Adding a custom value for missing annotation #116

Closed edg1983 closed 4 years ago

edg1983 commented 4 years ago

Hi bred!

I have a suggestion for your already amazing vcfanno.

When annotating AF from an external file (gnomAD for example) it would be more convenient to have the annotation field set to zero for variants not found in gnomAD VCF. In this way, one can simply filter for rare variant doing gnomAD_AF < 0.01 for example

In general, it would be great to have the possibility to specify in the toml configuration file how to annotate variants when they are not found in the annotation source, so one can decide to leave them un-annotated (as it is right now) or adding a value (like zero for AF annotation or some custom value for other kinds of annotations).

wm75 commented 4 years ago

hmm, that reminds me of a question I always forget asking: if I'm not mistaken, gnomAD has 0 values for AF already. What's the difference between an actual AF=0 and a variant without information. Are the zero ones rounded down from really small AFs or is it something else?

brentp commented 4 years ago

Hi, I think you can do this with a [[postannotation]] that takes your annotated value and returns -1 if it's undefined and the value if it is defined.

edg1983 commented 4 years ago

I will try with the post annotation as you suggested. Thanks!

brentp commented 4 years ago

@wm75 so variants were discovered in the cohort, but then filtered/QC-ed somehow so they have an AF of 0. there is no rounding.

wm75 commented 4 years ago

@brentp Thanks for the clarification!

edg1983 commented 4 years ago

Hi brent, I'm still trying to implement this correctly, but it seems I can not find the right recipe. Can you give me an example of how to configure a lua script and post-annotation to fill in missing annotations with a custom value as you suggested before?

I'm performing annotation with some exome AF. When a variant in my VCF is not present in the cohort_exome.vcf I want to set -1 for exome_af. So I have configured annotations as follows

[[annotation]]
file="cohort_exome.vcf.gz"
fields=["AF","nhomalt"]
ops=["self","self"]
names=["exome_af","exome_nhomalts"]

[[postannotation]]
fields=["exome_af"]
op="lua:checkaf(exome_af)"
name="exome_af"
type="Float"

Then I've prepared a custom.lua file as follows

function checkaf(v)
  local output = v
  if (v == nil) then output = -1 end
  return output
end

However, vcfanno gives me warning that the exome_af field do not exist in INFO and the -1 value is not inserted.

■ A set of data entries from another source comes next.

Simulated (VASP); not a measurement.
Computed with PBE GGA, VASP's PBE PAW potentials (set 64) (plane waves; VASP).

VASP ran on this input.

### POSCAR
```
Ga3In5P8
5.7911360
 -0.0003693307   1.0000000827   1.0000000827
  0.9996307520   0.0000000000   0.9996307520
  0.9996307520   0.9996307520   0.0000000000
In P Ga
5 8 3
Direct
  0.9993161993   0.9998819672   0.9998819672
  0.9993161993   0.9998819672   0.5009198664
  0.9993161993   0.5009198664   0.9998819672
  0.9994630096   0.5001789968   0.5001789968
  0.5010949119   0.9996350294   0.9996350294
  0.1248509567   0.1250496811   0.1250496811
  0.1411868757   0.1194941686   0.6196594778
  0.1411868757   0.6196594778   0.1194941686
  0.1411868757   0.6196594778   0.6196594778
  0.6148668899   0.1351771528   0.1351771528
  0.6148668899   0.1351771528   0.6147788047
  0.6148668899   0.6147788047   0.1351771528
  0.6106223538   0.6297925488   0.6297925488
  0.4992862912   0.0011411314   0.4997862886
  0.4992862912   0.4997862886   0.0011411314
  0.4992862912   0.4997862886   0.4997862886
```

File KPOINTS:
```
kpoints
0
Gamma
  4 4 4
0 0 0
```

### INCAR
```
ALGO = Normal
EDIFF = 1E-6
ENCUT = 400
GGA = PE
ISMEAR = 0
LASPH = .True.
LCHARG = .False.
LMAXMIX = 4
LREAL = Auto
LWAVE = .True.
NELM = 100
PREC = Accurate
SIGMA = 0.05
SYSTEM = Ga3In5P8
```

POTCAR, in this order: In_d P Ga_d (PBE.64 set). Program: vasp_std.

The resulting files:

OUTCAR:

brentp commented 4 years ago

well, that should have worked, but it didn't. I just pushed a fix for this and added something like your example as a test-case. thanks for the clear example. here is a linux binary with the fix. vcfanno_dev.gz

edg1983 commented 4 years ago

Hi brent,

Thanks for the quick fix! It works perfectly now. Just in case someone wants to replicate my approach, I've noticed that the previous version of my lua script replace missing values, but causes values already present to be outputted between square brackets like this

exome_af=[0.323]

So to obtain the desired result the lua script I've used is:

function checkaf(v)
  if (v == nil) then 
    output = -1
  else
    output = v[1]
  end  
  return output
end
brentp commented 4 years ago

you can also use table.concat if you want to join the values into a string.